Thursday, April 22, 2010

Dealing With Dragons, April 22

I have just reread an excellent book by Patricia C. Wrede called Calling on Dragons. Although I have already read it, I am still impressed with Wrede's very witty and clever writing style and I am always eager to "wrede" more. I've always wanted to be like the main character, Cimorene, even before I had read the book! I think this is a J-R book because I understand it, but I still can like it without thinking it is too childish.

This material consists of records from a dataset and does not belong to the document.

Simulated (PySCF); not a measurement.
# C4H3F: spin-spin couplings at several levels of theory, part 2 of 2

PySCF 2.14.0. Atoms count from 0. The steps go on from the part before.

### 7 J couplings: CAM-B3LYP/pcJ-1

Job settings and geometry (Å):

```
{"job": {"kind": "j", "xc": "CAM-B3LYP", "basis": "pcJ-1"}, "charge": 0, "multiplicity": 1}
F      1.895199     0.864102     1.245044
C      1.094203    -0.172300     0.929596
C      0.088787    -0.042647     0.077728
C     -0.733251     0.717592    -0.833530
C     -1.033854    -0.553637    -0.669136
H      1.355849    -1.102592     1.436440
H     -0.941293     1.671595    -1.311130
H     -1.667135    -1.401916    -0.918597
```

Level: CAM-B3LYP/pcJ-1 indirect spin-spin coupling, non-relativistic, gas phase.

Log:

One of the characters that definitely changed was Alianora, Cimorene's friend. At first, like when he and the other dragons' princesses came to Kazul's (the dragon that kept Cimorene) cave, she was timid. I also thought she was sort of being held back by Keredwel and Hanahh, the other two princesses. However, by the end she was very sure of herself, and helped stop the plot by the wizards. Cimorene changes later on in the series, but not so much now. Someone who really changed was the stone price. He seemed rather silly and didn't know what to do without orders (which I thought weird for a prince) but near the end he showed quick thinking when he melted Zemenar, and he was pretty self-confident (though stuff like that takes time), even when threatened by Antorell.
I liked how the resolution was solved, with Woraug the traitor turned into a frog and the wizards melted but not defeated and everyone living happily ever after. There isn't much I would like to change about the book; it's just too good, but I thought that the court philosopher claiming magic was trickery and smoke and mirrors and the like, given the fact the kingdom was on the edge of an enchanted forest, but I guess some people are like that.
I think the author's message is that rocking the boat is sometimes good.